Proxy drilling once again ...

From me, being a developer, it makes a lot of sense that they put work into making sure language invariants are being upheld, even if you're using a proxy. Yes, there's a lot of extra flexibility that could be unlocked if you allow proxies to break these invariants, but more flexibility isn't always a good thing (think of macros - tons of flexibility, and tons of danger and abuse as well - code that says it does one thing but actually does something completely different because of a hidden macro somewhere). The less invariants the language has, the more pitfalls it has that I have to be weary off, and the more likely it is for programs I write to misbehave if someone passes in a funky proxy.

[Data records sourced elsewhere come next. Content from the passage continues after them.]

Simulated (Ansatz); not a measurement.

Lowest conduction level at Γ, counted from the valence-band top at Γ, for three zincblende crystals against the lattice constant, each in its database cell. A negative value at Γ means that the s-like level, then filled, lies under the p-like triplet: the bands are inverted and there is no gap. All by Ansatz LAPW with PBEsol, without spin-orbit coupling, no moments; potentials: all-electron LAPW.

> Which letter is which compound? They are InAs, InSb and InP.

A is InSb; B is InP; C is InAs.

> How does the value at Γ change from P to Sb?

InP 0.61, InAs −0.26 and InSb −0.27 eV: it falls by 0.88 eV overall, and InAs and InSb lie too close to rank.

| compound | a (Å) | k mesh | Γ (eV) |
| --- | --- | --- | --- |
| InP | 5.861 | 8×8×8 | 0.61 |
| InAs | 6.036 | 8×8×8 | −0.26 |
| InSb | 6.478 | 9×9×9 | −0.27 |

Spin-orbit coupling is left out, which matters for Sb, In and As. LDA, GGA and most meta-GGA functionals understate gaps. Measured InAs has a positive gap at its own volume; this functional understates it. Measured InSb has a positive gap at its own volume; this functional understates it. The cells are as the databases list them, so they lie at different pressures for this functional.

I'm also not sure why so many of your arguments are founded on the typeof operator. I hate the typeof operator, it's so broken in so many ways. I wish they would come out with a newer operator/function/something that would replace the need to use typeof, and perhaps this new operator could actually make a distinction between arrays and other objects

2 Likes

I wasn't there when that decision was made but my understanding is that this is because before Proxy was added the language already had Array.isArray, the only class that back then and still today has such a predicate.

FWIW going back to 2010 it's possible to see the earlier designs of Proxy: https://youtu.be/sClk6aB_CPk. There isn't this target/witness object to enforce the invariants. But towards the end it does hint at the discussions to introduce invariants, with the context of limiting what host objects (i.e. browser C++ based objects) can do. A case he mentions is host objects that are callable but not functions.

1 Like

to whom it might concern, I've summarized all the shenanigans (or meant behavior to some) in here and suggested how to workaround these or yet another library I had to create to circumvent all the findings and limitations ... that's used in production already and 4 related projects are based on it: Proxy Traps Cheat Sheet (github.com)

I hope this helps at least developers but if you read through, you'll see how many inconsistencies there are beyond the Proxy as it is today.

It's a sealed shipped thing, I understand that, but I still hope in the future there could be something better than that, something that can proxy even primitives, if desired, or can proxy any held reference that comes from foreign PLs (WASM) or foreign realms (Worker/main) ... I am dealing with these things daily and the dance I need to do instead of just trusting traps is hardly bearable ... although tamed so far (but also only recently after new "break all things at runtime" discoveries).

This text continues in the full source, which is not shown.